GREEN BAY – No one is more keenly aware of the expectations for Tramon Williams than his head coach, Mike McCarthy; his position coach, cornerbacks coach Joe Whitt; or Williams himself.
And as the Green Bay Packers veteran cornerback enters the 2013 season committed to recapturing the 2010 form that put him in the upper echelon of NFL cover men, McCarthy, Whitt and Williams are all convinced that he can be that player once again, despite two somewhat disappointing seasons after suffering nerve damage in his shoulder in a collision in the 2011 regular-season opener.

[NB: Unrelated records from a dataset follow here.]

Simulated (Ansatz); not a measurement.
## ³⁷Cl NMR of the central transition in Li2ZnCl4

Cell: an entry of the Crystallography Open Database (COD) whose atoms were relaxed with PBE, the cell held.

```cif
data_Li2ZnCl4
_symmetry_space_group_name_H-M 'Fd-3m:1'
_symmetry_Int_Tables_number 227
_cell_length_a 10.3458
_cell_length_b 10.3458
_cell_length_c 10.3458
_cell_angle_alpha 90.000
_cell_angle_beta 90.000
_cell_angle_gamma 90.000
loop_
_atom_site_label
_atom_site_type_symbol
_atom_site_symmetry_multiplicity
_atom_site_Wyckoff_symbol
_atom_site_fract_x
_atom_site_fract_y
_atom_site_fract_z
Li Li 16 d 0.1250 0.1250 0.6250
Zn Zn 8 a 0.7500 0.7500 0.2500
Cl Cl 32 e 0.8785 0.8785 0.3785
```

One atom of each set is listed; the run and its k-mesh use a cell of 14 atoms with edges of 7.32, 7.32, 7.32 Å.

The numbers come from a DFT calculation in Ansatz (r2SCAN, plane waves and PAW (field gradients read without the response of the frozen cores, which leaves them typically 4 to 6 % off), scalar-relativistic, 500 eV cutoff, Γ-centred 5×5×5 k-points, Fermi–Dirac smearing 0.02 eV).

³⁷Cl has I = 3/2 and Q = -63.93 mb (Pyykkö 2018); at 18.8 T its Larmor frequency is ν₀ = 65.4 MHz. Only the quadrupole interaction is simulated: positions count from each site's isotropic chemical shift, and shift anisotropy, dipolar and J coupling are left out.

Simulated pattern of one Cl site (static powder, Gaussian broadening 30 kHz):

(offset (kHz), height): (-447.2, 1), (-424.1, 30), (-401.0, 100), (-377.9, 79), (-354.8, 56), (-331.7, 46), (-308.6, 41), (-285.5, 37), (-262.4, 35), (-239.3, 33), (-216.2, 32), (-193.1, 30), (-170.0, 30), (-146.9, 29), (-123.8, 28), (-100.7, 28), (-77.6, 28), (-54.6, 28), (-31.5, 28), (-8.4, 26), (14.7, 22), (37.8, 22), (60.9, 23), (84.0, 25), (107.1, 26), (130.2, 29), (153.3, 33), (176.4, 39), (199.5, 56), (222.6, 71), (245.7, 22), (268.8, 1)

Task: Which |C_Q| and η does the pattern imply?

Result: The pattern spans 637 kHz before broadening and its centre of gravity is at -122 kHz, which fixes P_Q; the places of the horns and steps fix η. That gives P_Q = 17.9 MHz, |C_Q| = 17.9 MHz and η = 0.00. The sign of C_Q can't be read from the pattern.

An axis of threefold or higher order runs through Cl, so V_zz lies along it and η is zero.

“Tramon Williams has obviously set a standard of play for himself. And that's really where you want him to get back to,” McCarthy said as the offseason organized team activity practices and minicamp wrapped up. “I always remembered when we signed Tramon and how he worked his way up on the practice squad. To me he would be the poster child for someone to come in to an NFL ballclub, particularly our place, you give a young man an opportunity... sitting in the front row, taking notes and just doing the things the right way.
“Yes, he's had a significant injury in the past that he's dealt with. He is truly one of the ultimate professionals on our football team. We just want to get him back play back to the standard that he has set."
That standard set by Williams was that of a shutdown corner. In 20 games (including playoffs) during the Packers’ Super Bowl XLV-winning season of 2010, Williams tallied 77 tackles, one sack, an eye-popping nine interceptions (including three in the playoffs) and broke up 31 passes. According to ProFootballFocus.com, Williams played a team-high 1,256 defensive snaps that season and was thrown 123 times. He allowed 56 completions for 690 yards, and quarterbacks had a passer rating of just 42.4 when throwing at him. He gave up four touchdowns that season against nine INTs and missed nine tackles. His most unforgettable play that season was a game-turning interception return for a touchdown in the NFC Divisional Playoff game at Atlanta.
Then came the Sept. 8, 2011 opener against the New Orleans Saints. Inadvertently hit by safety Nick Collins late in the game, Williams suffered nerve damage in his right shoulder that caused him to miss the following week’s game at Carolina. When he returned, he struggled with being physical – both at the line of scrimmage, when jamming receivers in man-to-man press coverage, and when tackling receivers after the catch.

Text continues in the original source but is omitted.